The war in Iraq has divided Democratic party presidential candidates during their second head-to-head live TV debate ahead of the 2008 US election.
Exchanges between the eight hopefuls at the debate in New Hampshire featured repeated calls for a US withdrawal.
There were also clashes over whether President George W Bush had made the US safer from terrorism since 9/11.
New Hampshire will play host to the Republican party's candidates for their third televised debate on Tuesday.
The state will be the first to vote in national primary elections early next year, from which the Democratic and Republican candidates chosen to fight it out for the White House in November 2008 will be chosen.
'I was wrong'
Sunday's debate at St Anselm College in Manchester was moderated by CNN news anchor Wolf Blitzer, joined by Tom Fahey from local daily The Union Leader and Scott Spralding from TV station WMUR.

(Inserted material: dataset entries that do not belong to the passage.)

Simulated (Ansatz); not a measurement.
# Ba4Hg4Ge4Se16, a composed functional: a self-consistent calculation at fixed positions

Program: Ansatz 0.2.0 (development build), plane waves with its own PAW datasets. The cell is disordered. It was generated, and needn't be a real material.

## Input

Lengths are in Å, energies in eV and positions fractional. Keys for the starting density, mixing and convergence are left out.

In the first hour of the two-hour debate, the candidates were each asked questions by Mr Fahey and Mr Spralding.
In the second half an audience of undecided New Hampshire voters took over.
The front-runners in the battle to win the Democratic nomination - New York Senator Hillary Clinton, Illinois Senator Barack Obama and former senator John Edwards - were among the first to clash.
Mr Edwards, who is trailing Senator Clinton and Senator Obama in the national polls, went on the offensive during the debate, attacking them both for a timid approach to enforcing President Bush to bring home troops from Iraq.
He said neither of them in their role as senators had spoken out loudly and clearly against legislation which failed to commit to a withdrawal date.
"There is a difference between leadership and legislating," he said.
Senator Obama responded to Mr Edwards's remarks by pointing out that he and Senator Clinton had voted in October 2002 in favour of the US-led invasion.
"I opposed this war from the start. So you're about four-and-a-half years late on leadership on this issue," said Senator Obama, who was not in the Senate in 2002.
"He was right, I was wrong," Mr Edwards conceded.
Senator Clinton continued to refuse to say her support for the invasion had been wrong at the time.
"That was a sincere vote," she said.
Nevertheless, she vowed to withdraw US forces and blamed President Bush for the current situation.
"This is George Bush's war. He is responsible for this war, he started the war, he mismanaged the war, he escalated the war and he refuses to end the war," she said.
The candidates also vowed to refocus the Bush administration's so-called war on terror, a day after US officials said they had exposed a plot to blow New York's John F Kennedy Airport.
After Mr Edwards called the war on terror a "political slogan, a bumper sticker", Senator Clinton said she disagreed.
"As a senator from New York, I have seen first hand the terrible damage that can be inflicted on our country by a small band of terrorists," she said.
"I believe we are safer than we were."
But Senator Obama said the war in Iraq had detracted from efforts to combat global terrorism.
"All of us are glad that we haven't had a terrorist attack since 9/11, and I think there's some things that the Bush administration has done well," he said.
"But, we live in a more dangerous world partly as a consequence of this president's actions."
Other topics discussed in the debate included the economy, immigration, national security, climate change and healthcare reform.
The BBC's James Coomarasamy says Sunday's contest was more free-flowing and substantive than when they first lined up in South Carolina in April.
But in general the Democrats remained keen to present a united front, perhaps none more so than Hillary Clinton who remains ahead in the national polls and seems likely to remain so after another assured performance, our correspondent says.
On Tuesday, the 10 Republicans seeking their party's nomination will debate the same top issues of the day.